Anders (Dragon Age II)
A contentious pick in the Dragon Age fandom, so I’ll set these particular stakes early: within the ‘attack and dethrone god’ genre of video games, I can’t get mad at a guy for blowing up a building. So many RPGs are about doing a revolution or sticking it to an institution. Exploding a church in a video game does not a gremlin make.
Being mean to other characters I romance, however, is a far greater sin. I romanced Anders first, and found him intensely passionate. I romanced Merrill second, and found Anders to be… intensely bad at taking rejection, issuing snide pot-shots, and criticising her religious views.
The ‘passionately jealous’ type is a horrible, terrible red flag in a real human being, but in a video game romance, I’ll happily listen to him talk about drowning the city in blood to keep the two of us safe… you know, for Merrill’s sake.
Shane (Stardew Valley)
I’ll allow that Shane is perhaps as far from the prototypical gremlin as we could get. He isn’t evil, he isn’t cruel, he doesn’t explode even a chicken coop. His standoffishness comes from ill mental health, not malice, and his character arc about working through his depression is poignant.

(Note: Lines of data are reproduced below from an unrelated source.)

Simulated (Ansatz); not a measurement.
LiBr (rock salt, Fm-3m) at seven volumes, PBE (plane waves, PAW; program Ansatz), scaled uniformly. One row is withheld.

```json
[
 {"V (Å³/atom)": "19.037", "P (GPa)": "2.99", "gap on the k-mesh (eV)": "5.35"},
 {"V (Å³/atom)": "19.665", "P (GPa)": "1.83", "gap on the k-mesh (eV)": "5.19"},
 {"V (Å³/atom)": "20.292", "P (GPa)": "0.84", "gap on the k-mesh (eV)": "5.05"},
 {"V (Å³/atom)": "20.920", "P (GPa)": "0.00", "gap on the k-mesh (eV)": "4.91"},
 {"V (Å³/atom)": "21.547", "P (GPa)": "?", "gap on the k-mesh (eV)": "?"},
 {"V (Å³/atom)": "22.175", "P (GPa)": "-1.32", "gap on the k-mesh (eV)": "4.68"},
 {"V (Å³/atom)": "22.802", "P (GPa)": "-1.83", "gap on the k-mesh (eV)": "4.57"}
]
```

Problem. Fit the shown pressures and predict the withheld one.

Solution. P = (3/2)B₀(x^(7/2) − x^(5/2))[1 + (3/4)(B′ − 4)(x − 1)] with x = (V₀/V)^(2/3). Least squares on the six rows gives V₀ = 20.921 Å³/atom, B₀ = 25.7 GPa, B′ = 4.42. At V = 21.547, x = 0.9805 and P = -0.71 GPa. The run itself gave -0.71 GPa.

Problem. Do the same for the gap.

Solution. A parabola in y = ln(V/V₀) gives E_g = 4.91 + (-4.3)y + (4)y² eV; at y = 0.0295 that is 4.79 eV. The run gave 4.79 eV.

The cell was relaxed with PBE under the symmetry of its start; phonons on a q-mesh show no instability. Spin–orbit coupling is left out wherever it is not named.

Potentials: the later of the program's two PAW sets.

I’m so invested in Shane’s character arc, in fact, that I always rush to get past that initial hump of hostility, and I’m always rewarded the same way. He writes me his letters in secret, and sends me gifts, saying he was thinking about me, and thought I might like them. And when I approach him in town, he shuts me down and begs me – offers me money, even – to leave him alone. No matter what kind of farm or playthrough I plan, it’s always a speedrun for pepper poppers just so he can deem to acknowledge me in public.
But there is no end: After the event where he reveals just how much he cares about his hens and how much joy they bring him, I once gifted him a chicken statue. And he hated it. At all turns, I am negged.
Solas (Dragon Age: Inquisition)
Here, the honourable mention: the gremlin I could not forgive, and the only explicit heterosexual on this list. (Notably, BioWare wanted to avoid the trope of the ‘depraved bisexual’.)
Like Anders, the feelings I had for Solas changed when I didn’t romance him. He biased my first playthrough with his approval of my dialogue-tree exploiting questions and the chance to show off what he knew. My second playthrough was biased by my own knowledge, and suddenly he appeared smug and condescending – and too humorless to pull it off. The magic was gone, and he was only an egg.
I affectionately call these characters awful, but the ones I love most are as awful as they are flamboyant as they are intentionally flagged as queer: the closer the portrayal of their sexuality is too incidental (or straight), the more traits like hedonism, recklessness, passion and wit drop away. What’s left is only being mean, and I’ll give myself some credit: that’s not a pitch for me!
There’s a comradery in the queercoding and all the baggage it contains, and in its absence, you should offer me a chicken coop. I will heavily drop my standards for women gremlin characters though, wherever they may be.